Spending Review: Why students are the biggest losers

The Department of Business Innovation and Skills has had its budget cut by 17%. Who loses? Students - specifically poorer students.

The decision to convert Maintenance grants for low-income families into loans was announced in July. Just under 600,000 students got a Maintenance grant last year.

The classes of 2016 onwards will still get financial support from government towards living costs at university.

In fact they'll have access to even more money, they'll just have to give it back, plus interest. This saves the government £2 billion.

The move is expected to save the government £680 million in the next five years. Credit: PA

Today, the Chancellor announced that the government will save a further £680 million over the next five years by squeezing English graduates with student loans taken out post-2012.

The earnings threshold above which those loans are repaid is to be frozen at £21,000 pa until April 2021 and the discount rate will be cut from 2.2% above inflation to 0.7%.

This is a lot less generous and by 2020 there will be 2.1 million graduates making higher monthly repayments sooner.

The student opportunity fund - which supports students from disadvantaged backgrounds attending university - is being cut in half (currently £385 billion year) with universities expected to pick up the slack.
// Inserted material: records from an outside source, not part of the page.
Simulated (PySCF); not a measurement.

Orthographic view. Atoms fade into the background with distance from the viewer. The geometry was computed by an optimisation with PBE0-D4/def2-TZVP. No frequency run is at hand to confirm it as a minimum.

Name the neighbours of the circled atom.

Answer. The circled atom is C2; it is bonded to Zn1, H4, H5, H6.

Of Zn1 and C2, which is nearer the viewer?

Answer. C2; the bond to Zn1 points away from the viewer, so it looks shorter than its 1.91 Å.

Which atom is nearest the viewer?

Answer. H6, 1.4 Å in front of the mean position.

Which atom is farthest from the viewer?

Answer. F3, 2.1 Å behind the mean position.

The adult skills budget - which is channelled at further education colleges - is being cut by £360 million although the "core" element is being protected in cash terms.

Chancellor George Osborne delivering his Autumn Statement. Credit: PA

Broadly speaking, universities and further education colleges sound relieved. They were expecting much worse.

As far as businesses are concerned the large science budget has been protected, as has funding for Innovate UK, although some of its grants will be converted into loans.

That’s the sort of shenanigans that would ordinarily upset business lobby groups, but they are too preoccupied gawping at the size of the Apprenticeship Levy they're being asked to pay.

It's a big tax on bigger companies and will raise around £3 billion a year.

The CBI warns the cost of this tax will dent profits and "reduce the scope for pay increases".

Universities and colleges were expecting to be hit much worse. Credit: PA

The Chancellor also made a lot of what looked like a tax break for beleaguered steel companies - but turned out not to be.

Exemption from environmental tariffs (the Renewables Obligation and Feed-in tariffs) will save steel companies nothing because they were already receiving compensation from the government for the bills they paid.

It will however save the Department for Business £410 million a year.

The real winner is government, the real loser is us.

The government expects the cost to end up on energy bills at a cost of around £5 a year.